So what we are saying is that we must augment classical modes of intelligence collection. These rest so heavily on SIGINT and are so strongly determined by the levels of cryptography and other concealment which communicators steadily devise that their immediacy of application is highly variable. But there are huge volumes of contemporary indicators in the open press, and radios, and videos, and telecommunications systems which must also be tracked.

The complexity and diversity of these knowledge sources have of course been recognized for some years. But the necessary automation and training in machine processing have not been pursued adequately in the intelligence community. The urgent requirement for the next moves is to establish a hierarchy of knowledge handling which makes available to the government's Central Intelligence authorities all phases of the unofficial sources of information.

At the very time when legislative and administrative barriers against the use of press, education, etc., by intelligence agencies are being erected, we are saying that the movement of society is such as to demand that our intelligence agencies create wholly new and extensive links with these activities. This is not to says of course, that so tightly controlled a society, with its disinformation ministry and all the rest, as the Soviets or Chinese will reveal through open sources invasion plans or even the exercise of new weaponry or supply of material to an African or Asian satellite.

Our theme does contain, however, strong implications concerning even those moves. These implications are that the trends in military and diplomatic telecommunications, which we have pursued for nearly three decades, strongly confirm our earlier findings and forecasts. These are that. although we must reinforce steadily our agencies’ brilliant efforts in collecting and penetrating the highest levels of encoded material, we shall nevertheless consistently find less and less direct accessibility through decryption, on a time scale fast enough to permit competent reactions or initiatives for the safeguarding of our Nation.

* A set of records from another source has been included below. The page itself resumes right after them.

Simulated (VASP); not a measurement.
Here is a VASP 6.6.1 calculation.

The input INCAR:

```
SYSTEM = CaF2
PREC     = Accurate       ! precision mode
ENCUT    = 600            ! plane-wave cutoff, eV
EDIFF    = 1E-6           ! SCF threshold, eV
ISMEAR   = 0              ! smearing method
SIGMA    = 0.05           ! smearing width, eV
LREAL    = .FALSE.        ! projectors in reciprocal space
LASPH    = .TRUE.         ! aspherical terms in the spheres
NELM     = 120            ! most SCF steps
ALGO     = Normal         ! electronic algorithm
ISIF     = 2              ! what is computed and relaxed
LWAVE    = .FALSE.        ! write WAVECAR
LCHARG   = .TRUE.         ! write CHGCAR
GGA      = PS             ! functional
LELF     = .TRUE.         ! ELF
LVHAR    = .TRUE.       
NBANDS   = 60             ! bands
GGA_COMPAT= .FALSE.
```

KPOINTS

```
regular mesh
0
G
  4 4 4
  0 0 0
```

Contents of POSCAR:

Rather, we shall have to develop another kind of socio-analysis in addition to the time-honored cryptography. It is one that is no less challenging and perhaps no less capable of crucial value. It in the psycho-socio-technical analysis of information indicators around the world. It is believed that modern states and their developing satellites will increasingly move into an era of communications and data processing in which a continuous reflection of their resources and internal tensions will be reflected. Populations will come to depend on radio and video systems, not only for their entertainment and education, but for interactions with their own social orders—frequently in the form of governments, but also from other institutions of politics and religion. Under such circumstances the effects on the fall harvest in the Soviet Union, which were widely displayed long before the invasion of Czechoslovakia, must be recognized as part of a whole.

A new series of norms of socio-political behavior must constantly be examined, and particularly with respect to fluctuations. This sort of analysis is worthy of the highest talents which have been well occupied in both NSA and CIA for some generations, for our more classic intelligence activities.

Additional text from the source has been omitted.